I have an SSD, but many of my tasks are still significantly slowed by the storage read and write times? Is there any software that can somehow optimize it? I already switched to SSD so I can't improve hardware anymore.
I tried to search or ask around but couldn't find any good answer.
Please read this, then provide more information, such as the make/model of the machine, the distro/version you are using, and anything else that may seem relevant.
yes, in general we can't suggest anything, there is no global solution. Would be nice to know more details, like:
how do you know it is slow (did you make any measurement or comparison)?
what is it all about (is it a database, a lot of small files or huge files or how is this storage used)?
what kind of OS and app is it?
what hardware do you have (storage, ram, cpu, swap, .... how is it configured)?
The very first step would be to find the real bottleneck, but without any usable information hard to tell anything.
You're barking up the wrong tree. Buy parts - that's how you do it. Spend money.
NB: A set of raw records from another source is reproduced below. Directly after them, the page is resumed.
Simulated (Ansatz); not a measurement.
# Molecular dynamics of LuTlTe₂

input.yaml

You get a go-faster stripe with fstrim. You get real speed with an NVME or two on a very decent motherboard. Watch your specs carefully, as my board has pcie-4.x on one nvme, but only pcie-3.x on the other. Anyhow, there's faster stuff about. Probably best to buy a server M/B.
Also an option is Raid 0, using 3 disks. Disks 1 & 2 stripe your data in turn, while disk #3 keeps track. Backups are essential.
Don't waste your time seeking some tweak that will magically multiply your access times or bandwidth.